Chicago IL (should be ILL) is the poster child for an insane pension program (mostly to municipal workers and public school teachers). But not only in the city of Chicago, but the state of ILLinois as well.
Consider that the unfunded liability in the state’s combined retirement systems has risen in 11 of the state’s past 12 years—despite a roaring stock market, despite a steady increase in contributions that now amount to a stunning $8 billion or so a year, and despite passage several years ago of a plan that markedly reduces benefits for those hired after Jan. 1, 2011. Between 2004 and 2016 (the last year for which audited financials are available) unfunded liability quadrupled, to $123.8 billion, according to the Illinois Commission on Government Forecasting and Accountability, the Legislature’s financial watchdog unit.

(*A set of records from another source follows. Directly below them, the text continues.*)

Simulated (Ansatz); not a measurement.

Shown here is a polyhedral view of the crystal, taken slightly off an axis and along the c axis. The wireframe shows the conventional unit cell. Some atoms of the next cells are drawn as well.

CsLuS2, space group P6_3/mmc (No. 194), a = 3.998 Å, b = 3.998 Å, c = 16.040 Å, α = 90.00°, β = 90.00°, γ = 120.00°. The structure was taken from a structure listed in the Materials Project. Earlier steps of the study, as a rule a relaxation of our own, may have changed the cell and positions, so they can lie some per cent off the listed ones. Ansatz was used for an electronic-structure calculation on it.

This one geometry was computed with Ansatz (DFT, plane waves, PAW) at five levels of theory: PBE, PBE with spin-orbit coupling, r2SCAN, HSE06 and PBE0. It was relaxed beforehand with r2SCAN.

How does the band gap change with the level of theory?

So, how will Chicago ILL and the State of ILL pay for this pension morass? TAX ANYTHING THAT MOVES!!!!!!!
Chicago is one of the most heavily taxed cities in the country. In addition to holding the title for the highest sales tax nationwide, the city also levies additional taxes on bottled water and cell phones.
The amusement tax was actually passed several years ago and included almost all forms of entertainment. Whether residents are looking to spend an evening at the theater, see a concert, cheer on their favorite sports team, go to a nightclub, or even catch a movie, they are on the hook for an additional 5 percent tax.
The city has had to get creative when it comes to extorting money from its residents.
In 2015, the amusement tax was expanded as city officials realized they could bring in additional revenue with the creation of a “cloud tax.” Capitalizing on the popularity of streaming services, the city began instituting a 9 percent tax for using platforms like Netflix, Hulu, Spotify, and others. And thanks to the inclusion of the streaming services, the amusement tax now brings in about $12 million annually. It also applies to anyone whose billing address is within city limits.
The city of Chicago is currently operating on a $400 million deficit. It’s no wonder, then, that the city has had to get creative when it comes to extorting money from its residents. The amusement tax was created as a means of decreasing the deficit and aiding the city in paying for additional expenditures, which essentially means that Chicago dwellers are once again on the hook for the government’s poor decisions.
To make matters worse, Chicago is also a city with a horrible reputation for government corruption, and especially corruption within the local police force. When Democratic Mayor Rahm Emanuel approved the additional tax on streaming services, it was done so with the explicit purpose of helping to fund the $530 million increase given to Chicago’s police force. However, even with the increased funding, Chicago law enforcement has still been unable, or unwilling, to combat the city’s skyrocketing crime rates.
According to a new report by Moody’s Investors Service, Illinois’ unfunded pension liabilities equaled 601 percent of state revenues in 2017, a U.S. record!!
And now PlayStation begins collecting amusement tax from Chicago users.
Nicolas Maduro: “I approve of Chicago’s message!”